With the farm asleep under a thick blanket of snow, the holiday season behind us and spring ahead of us, we've fallen into a comfortable routine of farm chores: ploughing snow, taking care of animals (poop, scoop, repeat) and tending to the wood furnace.
Since we've found ourselves in something of a mid-winter lull (or is it the eye of the storm perhaps? I’m not sure) I thought it was a good time to start putting plans together for spring.
And I've got to admit – it’s got me feeling a bit overwhelmed (though spending too much time in the planning stage has never served me very well. Let's just say I could be the poster child for the the expression, "Get out of your head and into your life.")
For anyone who’s been reading since the beginning, yes, it doesn't take much for me to get feeling overwhelmed. And for those of you thinking to yourself, “For goodness sake’s girl, stop worrying so much and go plant yourself a tomato,” you’re probably right.
But here’s the thing. While I've always loved poking around in the dirt, our backyard at our house in the burbs was all shade. Any vegetables I started from seed (some tomatoes and herbs, I think a bean plant or two) were stuck in pots and shuffled around to chase the meagre rays of dappled sunlight.
While it’s possible to cultivate amazing container gardens, my veggies never did very well (my shade garden was quite lovely though, filled with hostas and bleeding hearts, impatiens, hydrangeas and bee balm.)
At the farm, the sky is truly the limit and I’m faced with loads of decisions and choices – heirloom seeds versus hybrids, early, mid or late season varieties (or all three), what veggies should I plant with which flowers, how should I configure my beds and when will I ever find the time to figure out a drip irrigation system fed by rain barrels?

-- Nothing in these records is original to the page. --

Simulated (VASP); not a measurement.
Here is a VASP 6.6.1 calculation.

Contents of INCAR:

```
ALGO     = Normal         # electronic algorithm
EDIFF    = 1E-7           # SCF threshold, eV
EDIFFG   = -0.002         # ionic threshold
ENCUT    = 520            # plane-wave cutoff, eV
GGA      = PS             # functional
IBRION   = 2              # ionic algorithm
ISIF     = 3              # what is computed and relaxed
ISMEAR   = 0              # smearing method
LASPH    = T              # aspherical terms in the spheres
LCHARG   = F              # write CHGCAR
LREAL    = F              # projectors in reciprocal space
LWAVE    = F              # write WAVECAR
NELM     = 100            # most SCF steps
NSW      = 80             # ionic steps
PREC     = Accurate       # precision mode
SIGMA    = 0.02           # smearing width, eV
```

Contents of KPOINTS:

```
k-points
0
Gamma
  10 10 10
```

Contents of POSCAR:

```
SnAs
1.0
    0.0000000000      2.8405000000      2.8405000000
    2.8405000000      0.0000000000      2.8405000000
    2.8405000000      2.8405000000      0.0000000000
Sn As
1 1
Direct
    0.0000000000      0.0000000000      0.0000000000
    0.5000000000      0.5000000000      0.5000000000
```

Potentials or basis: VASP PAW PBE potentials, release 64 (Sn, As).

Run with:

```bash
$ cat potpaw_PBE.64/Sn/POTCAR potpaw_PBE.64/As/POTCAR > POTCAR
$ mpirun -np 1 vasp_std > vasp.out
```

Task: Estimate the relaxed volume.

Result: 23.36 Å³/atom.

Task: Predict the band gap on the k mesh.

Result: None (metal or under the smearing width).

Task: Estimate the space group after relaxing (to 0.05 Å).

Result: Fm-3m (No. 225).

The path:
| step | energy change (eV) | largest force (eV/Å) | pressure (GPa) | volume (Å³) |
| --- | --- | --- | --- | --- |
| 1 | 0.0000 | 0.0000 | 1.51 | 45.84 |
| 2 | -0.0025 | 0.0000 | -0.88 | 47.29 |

You might argue, that’s just logistics. And technically, it is. But that’s not so apparent once you’ve made cultivating a garden much more significant that just poking around in the dirt and growing for the sheer pleasure of it.
With all this talk of climate change, peak oil, long food miles, tainted produce and food recalls, factory farming, GMOs, not to mention the words “global economic downturn,” I’ve decided that becoming more self-reliant isn’t simply a lifestyle choice – it’s a necessity.
Now do you see where the “overwhelmed” part comes in?
I'm looking to make the “right” decisions and "optimize my prospects for success". (Remember, recovering type-A personality here.) And yet with each gardening book, magazine and seed catalogue I read, I find myself getting worked up into a bigger and bigger tizzy.
Then just this morning, I read this passage in the book, “Crockett’s Victory Garden”:
What a lovely, simple message: it’s about gardeners doing their part.
“There is no mystery about gardening, just the wondrous fact that seed time and harvest occur each year, generation after generation, wherever the soil is tilled.
If gardeners do their part, they can confidently expect the miracle to continue as it has through all time.”
What I like about this passage is that it appeals to the activist in me -- do your part for the cause (think Victory Gardens from the war years) -- but it’s also about just doing your part in the garden. Show up, start small, revell in the successes and learn, graciously, from the mistakes.
That's what I got out of it, at least.
Now if you'll excuse me, I’m off to go find a seed catalogue and write me a veggie wish list for this year’s garden. It’s a tough job, but somebody’s got to do it, all in the name of doing one's part.
In the meantime, if anyone would like to share their experiences with their first veggie garden, I'd love to hear all about it!